Transportation was a large issue: I unfortunately don't have a citation, but my notes from a class I took a couple years ago are as follows:
There were 2 ages of Imperialism: Pre-industrial and industrial, the 2nd age beginning in the late 19th century.
Important differences in overseas expansion efforts between the pre-industrial and the industrial eras
- Material goods
- In the pre-industrial era, European countries expanded overseas to seek precious metals, manufactured goods such as cotton and silk textiles, and luxury items such as spices (1st era)
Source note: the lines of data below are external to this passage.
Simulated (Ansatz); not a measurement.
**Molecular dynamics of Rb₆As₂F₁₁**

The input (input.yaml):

- In the industrial era, imperialism occurred to secure supplies of raw materials for European industrial enterprises and to secure markets for manufactured goods (2nd era)
- Geographic Spread
- In the pre-industrial era, limited technological capabilities generally forced Europeans to colonize very limited areas such as islands and coastal enclaves—only in North America could extensive areas be settled
- In the industrial era, technical advancements and mechanical superiority allowed European, American and Japanese forces to physically conquer vast swathes of foreign territory
One reason could be that the late 19th century just isn't that long before WWI, and the beginning of the end of direct Imperialism. That isn't much time to set up colonies.On the other hand Britain managed to heavily colonize North America and Australia before this time, and likewise, Spain did South America.
If you look at Africa as well, there were instances of direct colonization, most notably the Boers of Orange Free State and Transvaal whom were of Dutch descent, and the colonization of South Africa.